Arts and Entertainment

Alumna gifts art exhibit to promote deeper understanding of the LGBTQ community

Jennifer Storm shows a panel of the Jennifer R. Storm Family Flag Project, which she recently gifted to the LGBTQA Student Resource Center.  Credit: Penn StateCreative Commons

UNIVERSITY PARK, Pa. — Penn State alumna Jennifer Storm recently donated the Jennifer R. Storm Family Flag Project to the Penn State LGBTQA Student Resource Center. Storm conceived the project to give a visual presence to the harassment, violence and discrimination experienced by the LGBTQ community.

The Jennifer R. Storm Family Flag Project is a community created visual display, similar to the Clothesline Project. The project transforms the rainbow flag, a symbol of the LGBTQ community, into an exhibition of personal stories. Storm has collected hundreds of stories through interactive workshops where individuals create panels to represent their experiences or the experiences of someone they know.

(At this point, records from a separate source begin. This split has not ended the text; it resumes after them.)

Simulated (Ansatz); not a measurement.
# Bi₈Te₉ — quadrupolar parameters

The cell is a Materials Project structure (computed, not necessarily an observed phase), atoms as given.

“I brought the project back to Penn State because this is where it belongs,” Storm said. “It was born here out of my experiences and the experiences of so many other LGBTQ students on this campus.”

The project came after the frustration and sadness Storm felt in the wake of the murder of a gender non-conforming 16-year-old Native American from the Navaho tribe. The silence of the public and the media in response to the event activated in Storm a need to bring awareness to the silence surrounding so many of these acts of hate, discrimination and violence directed toward LGBTQ individuals and their various intersecting identities.

The goal of the project is to raise awareness of this silent suffering in a non-threatening way. But through the workshops, the project also serves as a powerful medium for people to creatively express themselves as well as an outlet for healing.

The LGBTQA Student Resource Center, a unit of Penn State Student Affairs, plans to display the Jennifer R. Storm Family Flag Project’s six panels during Pride Week in March 2018. The center staff is also exploring a permanent home for the project at Penn State. The center plans to continue the mission and founding principles of the project and work with students to continue growing the Penn State LGBTQ+ story.

“We are honored that Jennifer decided the project should live at Penn State,” said Brian Patchcoski, director of the LGBTQA Student Resource Center. “The project embodies so many aspects of the larger human experience that will absolutely connect with the Penn State community. I believe it will help us to expand the understanding of the diversity within and outside the LGBTQ+ community. We hope to build upon the wonderful foundation that Jennifer has created and challenge our students to create the next chapter for this project. We hope having the project and panels at Penn State will spark ongoing discussions about identity and promote an understanding of LGBTQ+ issues and experiences through visual expression.”

“I hope someone sees the panels, feels like they are walking in someone else’s experiences, and then walks away with a different perspective or reality than they had before,” said Storm. “I want the project to be a memorial to the hurt and pain experienced by the LGBTQ community, but also serve as a means of visual hope and gratitude for those who went before us and paved a more accepting and loving world.”